Copyright – Les Echos – Fabien Rech
Would you give your house keys to a complete stranger when you are on vacation? Probably not. Human instincts opt for a safer solution.
The question of security is the major constraint preventing more widespread adoption of cloud computing technology. A study by Crowd Research Partners revealed that nine out of 10 professionals worry about safety and security. Data breaches remain the biggest concern for businesses that deploy private cloud servers, software cloud servers (Software as a Service, SaaS), or infrastructure cloud products (Infrastructure as a Service, IaaS).
Still, overall spending in cloud services are not suffering as a result, with 80% of all new IT budgets expected to be dedicated to cloud investments in the upcoming year.
In addition to the different specific security solutions that a client can adopt to secure a data center or a cloud solution, one of the major distinguishing characteristics is the fact that cloud providers rely on a shared accountability model that distributes the risks between buyer and seller.
Typically, SaaS providers offer various security levels and application systems while IaaS specialists tend to assign the responsibilities to the client. No public cloud provider today seems to assume full responsibility for user access and data protection, although there are steps that can be taken to support the connection efforts.
Different standards, necessary reflection
Managing a system environment for a secure IaaS resembles the installation and upkeep of a home plumbing system, based on components such as operating systems, networks, virtual machines (VM) and the management of services and containers. The challenge here is trusting the cloud provider so it is able to facilitate maintenance at the systemic level, via bug fixes and updates.
Cloud agencies are also capable of providing an all-inclusive service that includes the virtual server instances necessary to resolve all bugs in real-time. One of the drawbacks of the public cloud is the possibility of forgetting to close certain VMs and containers that had been opened. These so-called “zombie” processes constitute a hidden security threat in most systems.
Today, more and more companies rely on containers to facilitate application deployments and the management of underlying infrastructure design, and they use containers to rapidly deliver new applications both within a physical server and in a VM. However, companies should be aware that this market is not yet mature and the security — even if it is improving — remains one its weak points.

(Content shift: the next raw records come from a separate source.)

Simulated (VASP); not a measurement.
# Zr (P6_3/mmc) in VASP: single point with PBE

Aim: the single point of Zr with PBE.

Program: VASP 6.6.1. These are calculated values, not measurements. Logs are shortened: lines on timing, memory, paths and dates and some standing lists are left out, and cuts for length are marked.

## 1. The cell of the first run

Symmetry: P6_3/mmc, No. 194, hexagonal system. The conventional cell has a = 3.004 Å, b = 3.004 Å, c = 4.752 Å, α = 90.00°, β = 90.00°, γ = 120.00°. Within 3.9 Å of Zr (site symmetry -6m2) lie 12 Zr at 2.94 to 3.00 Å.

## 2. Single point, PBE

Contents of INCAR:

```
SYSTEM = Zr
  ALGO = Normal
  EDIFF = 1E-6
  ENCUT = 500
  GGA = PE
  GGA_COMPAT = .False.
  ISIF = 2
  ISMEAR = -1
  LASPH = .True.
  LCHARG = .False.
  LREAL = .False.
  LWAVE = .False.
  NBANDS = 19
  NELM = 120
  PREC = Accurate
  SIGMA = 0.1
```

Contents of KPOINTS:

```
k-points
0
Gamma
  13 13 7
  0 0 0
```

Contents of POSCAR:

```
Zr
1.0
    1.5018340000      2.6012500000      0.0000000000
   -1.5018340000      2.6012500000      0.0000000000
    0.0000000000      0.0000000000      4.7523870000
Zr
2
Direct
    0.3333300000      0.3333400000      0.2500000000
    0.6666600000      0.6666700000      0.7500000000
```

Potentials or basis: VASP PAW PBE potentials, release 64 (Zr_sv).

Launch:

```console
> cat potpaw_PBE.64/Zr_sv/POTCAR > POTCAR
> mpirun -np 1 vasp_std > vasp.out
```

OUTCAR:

Within the framework of Application Security, which primarily includes the management of identity and access, major financial investment is not necessarily the best course of action. One alternative is the definition and implementation of a policy limiting the ability of users to deploy applications in Cloud IT without checkpoints. Next comes the need to rely on an approach based on employee recognition and identity management. To reduce the risk of identity theft, you should opt for a multi-factor authentication approach that will combine several devices/applications (SMS, email, face recognition, etc.) before allowing a person access to a system.
Employees must also contribute to security, particularly for access to applications that use identity management tools, implying that internal teams have equal use of protocols to access secure information, like LDAP or Active Directory.
For companies that directly activate this type of directory, the adoption of a cloud broker supports a single connection facilitating user access to all cloud services from their local directory. With such a device, the IT team retakes control over direct access on the workstation and ensures greater visibility of users’ own information. Choosing a secure VPN provides the company the assurance of never being exposed to the public internet, closed employee sessions, and sensitive data.
The issue of encryption
What is sure regarding data security in the cloud today is that no supplier is ready to take responsibility. Granted, certain security options, such as the encryption of data, are on offer. But you would be surprised to learn that the data is only partly encrypted or that the option for encryption is simply not offered by some suppliers. All IT professionals should be aware that the AES 256-bit encryption is now considered inadequate.
In terms of encryption, the most important thing for a company is to retain control of the key dedicated to ensure data security. Otherwise, know that the risk of loss and theft does indeed exist. Similarly, data should not be encrypted when used. However, some providers require data to be transmitted in plain text, which also poses a security risk.
It is crucial to understand that the cloud is a technology that cannot be secured in a piecemeal manner. From start to finish, the challenge is in finding solutions that can be integrated within the overall IT environment and not built on afterwards.
Before committing to a cloud contract, companies must ensure certain prerogatives. No matter the chosen provider, the security guarantees must be stipulated in the contact and in the SLA.
The agreement between the supplier and the client must specify what measures will be employed, penalties for the service partner in the case of non-compliance, how non-compliance will be deferred, and how the assessment of non-compliance will operate with respect to contractual conditions. In short, all parties should agree on how to truly guarantee that the cloud’s keys will not be slid under the door, accessible to anyone who passes by.